In their petition to the FMC the Coalition was especially concerned about the assessment of demurrage and detention charges by terminals and ocean carriers when delays of picking up containers are beyond the shipper’s control.
The Federal Maritime Commission’s proposed interpretative rule would clarify under what circumstances it would consider ocean carriers’ and marine terminals’ detention and demurrage rules and practices to be likely unreasonable
- when cargo is not available for pickup during free time
- when pickup appointments are unavailable within a reasonable time frame
- when cargo interests/owners are not provided adequate notice that the cargo is available for pickup, and free time does not start until notice of availability has been provided.

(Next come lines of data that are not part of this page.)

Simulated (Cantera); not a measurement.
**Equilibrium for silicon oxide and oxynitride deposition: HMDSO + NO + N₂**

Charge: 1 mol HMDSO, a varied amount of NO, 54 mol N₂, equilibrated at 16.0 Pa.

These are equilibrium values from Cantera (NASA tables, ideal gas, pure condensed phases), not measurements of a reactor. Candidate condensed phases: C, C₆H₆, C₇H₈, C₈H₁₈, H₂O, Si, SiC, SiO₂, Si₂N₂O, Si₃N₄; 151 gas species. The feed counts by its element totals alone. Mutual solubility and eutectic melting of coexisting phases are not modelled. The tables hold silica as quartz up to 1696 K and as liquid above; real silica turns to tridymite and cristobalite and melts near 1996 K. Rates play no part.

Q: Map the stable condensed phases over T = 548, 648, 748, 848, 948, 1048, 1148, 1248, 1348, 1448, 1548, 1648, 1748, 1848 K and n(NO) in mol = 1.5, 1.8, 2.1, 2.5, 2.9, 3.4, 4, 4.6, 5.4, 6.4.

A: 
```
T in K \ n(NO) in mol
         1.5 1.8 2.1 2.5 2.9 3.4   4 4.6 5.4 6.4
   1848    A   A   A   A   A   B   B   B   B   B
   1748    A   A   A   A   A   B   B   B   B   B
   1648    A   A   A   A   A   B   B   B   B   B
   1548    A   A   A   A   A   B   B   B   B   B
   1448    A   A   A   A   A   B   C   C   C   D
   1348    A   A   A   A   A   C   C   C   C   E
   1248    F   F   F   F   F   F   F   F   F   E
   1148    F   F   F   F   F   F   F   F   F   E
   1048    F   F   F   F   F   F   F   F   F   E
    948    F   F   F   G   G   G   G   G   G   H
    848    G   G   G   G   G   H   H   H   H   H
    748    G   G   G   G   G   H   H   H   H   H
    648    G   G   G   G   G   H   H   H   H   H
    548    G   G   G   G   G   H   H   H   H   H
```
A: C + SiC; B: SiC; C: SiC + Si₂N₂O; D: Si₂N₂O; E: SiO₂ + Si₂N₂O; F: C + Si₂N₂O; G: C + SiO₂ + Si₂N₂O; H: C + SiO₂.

- when pickup appointments are not guaranteed to be available within a certain period after providing notice of container availability.
- when dispute resolution procedures are not clarifying points of contact, time limits for filing claims, and types of evidence that will be considered.
- when carriers and marine terminal operators do not provide enough billing information and evidentiary guidance to enable cargo owners to contest potential improper demurrage and detention charges.
(the above are excerpts/summaries of a Transportation Update prepared for members of the Coalition for Fair Port Practices by Karyn A. Booth, Esq. (202) 263.4108 of Thompson Hine LLP)
Marine terminal operators and carriers reportedly have countered their customers’ demands for fair demurrage and detention rules as summarized above by suggesting their existing rules are indeed encouraging better cargo flow, and that too much rigidity (?) will only further complicate commercial disputes.
The FMC has been seeking comments on their proposed rule by Oct. 17th and it will take some time after that before they will announce their final rule.